Monday, March 19, 2018
Chinese memory chip manufacturers pose no serious threat yet to established players, Micron Technology CEO Sanjay Mehrotra said, citing high barriers to entry for aspiring global suppliers.
China's state-owned Tsinghua Unigroup has strengthened its presence in the memory market, enough so that Apple is considering procuring NAND flash memory from subsidiary Yangtze Memory Technologies. Unigroup made an unsuccessful $23 billion bid to buy Micron in 2015.
But Chinese companies remain in the "very early stages of developing" NAND and DRAM technologies, Mehrotra told Nikkei here.
"To be a meaningful player, you need leading-edge technology, you need intellectual property, you need a large scale of production, you need product design, product specifications that meet customer application requirements, and you need quality," the Micron chief said. "All of this requires a tremendous amount of capability, which other companies have built over the course of many decades."
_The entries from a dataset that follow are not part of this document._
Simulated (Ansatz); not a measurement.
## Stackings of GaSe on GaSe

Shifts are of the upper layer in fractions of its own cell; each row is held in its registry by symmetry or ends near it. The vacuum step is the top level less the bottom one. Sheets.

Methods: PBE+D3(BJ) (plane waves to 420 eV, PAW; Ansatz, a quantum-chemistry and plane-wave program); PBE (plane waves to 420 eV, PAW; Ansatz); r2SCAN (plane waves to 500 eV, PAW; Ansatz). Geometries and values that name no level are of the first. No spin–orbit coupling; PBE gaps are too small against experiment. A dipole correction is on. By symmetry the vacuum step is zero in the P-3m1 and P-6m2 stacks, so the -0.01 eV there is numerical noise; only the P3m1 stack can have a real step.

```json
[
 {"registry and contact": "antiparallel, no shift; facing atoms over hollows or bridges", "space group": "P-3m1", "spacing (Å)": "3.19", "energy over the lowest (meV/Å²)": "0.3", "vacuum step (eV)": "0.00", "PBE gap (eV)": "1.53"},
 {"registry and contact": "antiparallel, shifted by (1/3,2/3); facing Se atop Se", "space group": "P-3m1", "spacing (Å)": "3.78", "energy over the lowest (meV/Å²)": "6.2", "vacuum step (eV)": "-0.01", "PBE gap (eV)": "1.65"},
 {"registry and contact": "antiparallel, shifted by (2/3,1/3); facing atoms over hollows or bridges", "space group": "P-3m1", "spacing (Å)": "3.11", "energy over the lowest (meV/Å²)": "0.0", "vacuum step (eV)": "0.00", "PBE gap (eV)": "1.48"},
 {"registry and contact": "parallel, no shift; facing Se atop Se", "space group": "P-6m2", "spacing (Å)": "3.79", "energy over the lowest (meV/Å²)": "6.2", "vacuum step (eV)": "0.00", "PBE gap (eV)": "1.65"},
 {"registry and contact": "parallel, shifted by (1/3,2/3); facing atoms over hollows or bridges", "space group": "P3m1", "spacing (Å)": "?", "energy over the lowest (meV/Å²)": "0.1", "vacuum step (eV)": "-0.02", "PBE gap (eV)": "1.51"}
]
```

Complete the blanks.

Mehrotra also stressed the importance of intellectual property such as patents. "Large global customers want to make sure that the products that are designed have proper IP, and China does not today have IP rights for DRAM or NAND," he said.
Memory is a crucial input for smartphones as well as data centers and other information technology infrastructure. China has launched a national effort to become self-sufficient in semiconductors.
The country serves as a vital market for Micron, Mehrotra said, noting that "we have very important large customers in all of our market segments, for our DRAM solutions as well as for our NAND solutions."
"We also have back-end assembly and test manufacturing capability in Xi'an," he added.
Samsung Electronics of South Korea holds a wide lead over rival memory chip suppliers in terms of market share. But Mehrotra emphasized Micron's technological strengths, noting that it is the only company aside from Samsung and compatriot SK Hynix to have both DRAM and NAND capabilities.
"I believe Micron has the best portfolio of technologies in the world, better than any other company," he said, mentioning cost-effective DRAM and NAND production, its own 3D XPoint memory and technologies still in the pipeline.
Mehrotra sounded bullish on the outlook for memory prices, arguing that the boom-bust cycles to which the market is notoriously prone will become shorter.
"I definitely do think that the demand drivers for DRAM as well as NAND are the best ever," he said. These include sources as diverse as data centers, mobile phones, personal computers, autos, smart homes and smart cities.
"All of these trends are big trends, and they are global trends and they are [long lasting] in nature," he said, adding that this combination creates a demand environment "very different from any time in the past."
Micron acquired what was then Elpida Memory in 2013 after the cash-strapped Japanese chipmaker filed for bankruptcy amid a plunge in DRAM prices. The deal gave the U.S. buyer a fabrication facility in Hiroshima into which it has poured billions of dollars since the takeover, according to Manish Bhatia, executive vice president of global operations.
"The Hiroshima site, combined with our design operations in Hashimoto [near Tokyo], are very, very important to Micron's product portfolio in DRAM," Bhatia told Nikkei.
The Hiroshima facility is a hub for advanced manufacturing as well as for low-power products, which are important components for smartphones, motherboards and "internet of things" devices, he said.
The company is considering investing billions of dollars more at the facility to "try and strengthen our technology competitiveness," he said.